A few common organic chemicals found in every puddle and a bolt of lightning to get things started creates the necessary nucleotides after every thunderstorm, and from then on it's simply a matter of luck whether they hit on the double helix and start reproducing. Aristotle was right, in a sense, though 23 centuries ago he couldn't possibly have known it. Shelby looked so crestfallen that I tried to soften the blow by asking his advice on how to create a frog, but it seems he hadn't got that far, so I shut up.
To me it seems a bit weird that anyone would want to create life in a laboratory, when the time-tested procedure can so easily be enjoyed in the comfort of your own home. And anyway, if you'll just try planting late in the day when the gnats are biting, there's too darned much life around here already.
But no doubt Shelby's aim was to create artificial soldiers to fight our wars without having to resort to the immensely unpopular draft. My own view is that we should quit declaring war as a means of reviving a listless economy, and think of some other way to make people start spending money again.
Which raises the question of why they aren't spending at the required rate, and the answer, of course, is that for people, unlike governments, there comes a level of debt at which they hesitate to acquire more, thereby automatically setting the stage for a recession. But the Keynesian solution is now old hat, and we must try something else.
So my daring contribution is not to just keep reducing interest rates so as to encourage more borrowing, but to declare a moratorium on all personal debt, reimbursing creditors out of tax funds that would otherwise go to prosecuting war. If, instead of worrying about how in the world you're going to pay off your debts, you get told that come Monday you don't have any, I guarantee you'll be off to the super the same day.

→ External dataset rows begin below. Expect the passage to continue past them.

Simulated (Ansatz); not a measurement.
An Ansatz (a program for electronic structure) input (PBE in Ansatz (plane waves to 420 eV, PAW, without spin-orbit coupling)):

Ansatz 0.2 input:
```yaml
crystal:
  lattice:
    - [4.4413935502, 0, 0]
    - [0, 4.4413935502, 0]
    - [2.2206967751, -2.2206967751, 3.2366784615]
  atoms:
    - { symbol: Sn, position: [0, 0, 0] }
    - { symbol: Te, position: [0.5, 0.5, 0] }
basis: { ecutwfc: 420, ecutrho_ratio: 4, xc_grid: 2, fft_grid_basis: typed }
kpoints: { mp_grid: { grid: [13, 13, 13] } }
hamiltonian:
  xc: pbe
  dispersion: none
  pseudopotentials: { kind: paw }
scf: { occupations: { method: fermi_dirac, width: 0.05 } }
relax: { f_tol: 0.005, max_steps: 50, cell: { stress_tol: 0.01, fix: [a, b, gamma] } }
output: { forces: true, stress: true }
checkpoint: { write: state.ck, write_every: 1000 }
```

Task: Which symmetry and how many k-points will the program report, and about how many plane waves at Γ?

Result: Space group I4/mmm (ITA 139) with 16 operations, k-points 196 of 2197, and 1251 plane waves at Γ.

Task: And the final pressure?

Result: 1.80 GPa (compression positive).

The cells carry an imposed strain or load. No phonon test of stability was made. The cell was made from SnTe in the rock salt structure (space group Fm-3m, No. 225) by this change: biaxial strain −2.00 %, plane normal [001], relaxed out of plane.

The reasoning behind this seemingly absurd proposition is that the current arrangements for creating wealth benefit the wrong people: the manufacturers of material intentionally scheduled for destruction, who are not the ones who keep the economy humming. We need to benefit the ordinary consumer who isn't pulling his weight for the reason stated.
I am aware that the concept of debt forgiveness runs counter to the principles of nonconformist morality, not to mention those of creditors who would hate to be paid off in government funds, but now is the time to strike, while the opposition is at its weakest. Anyway, have a go at it on a small scale at first, and if it doesn't work, I'll think of something else.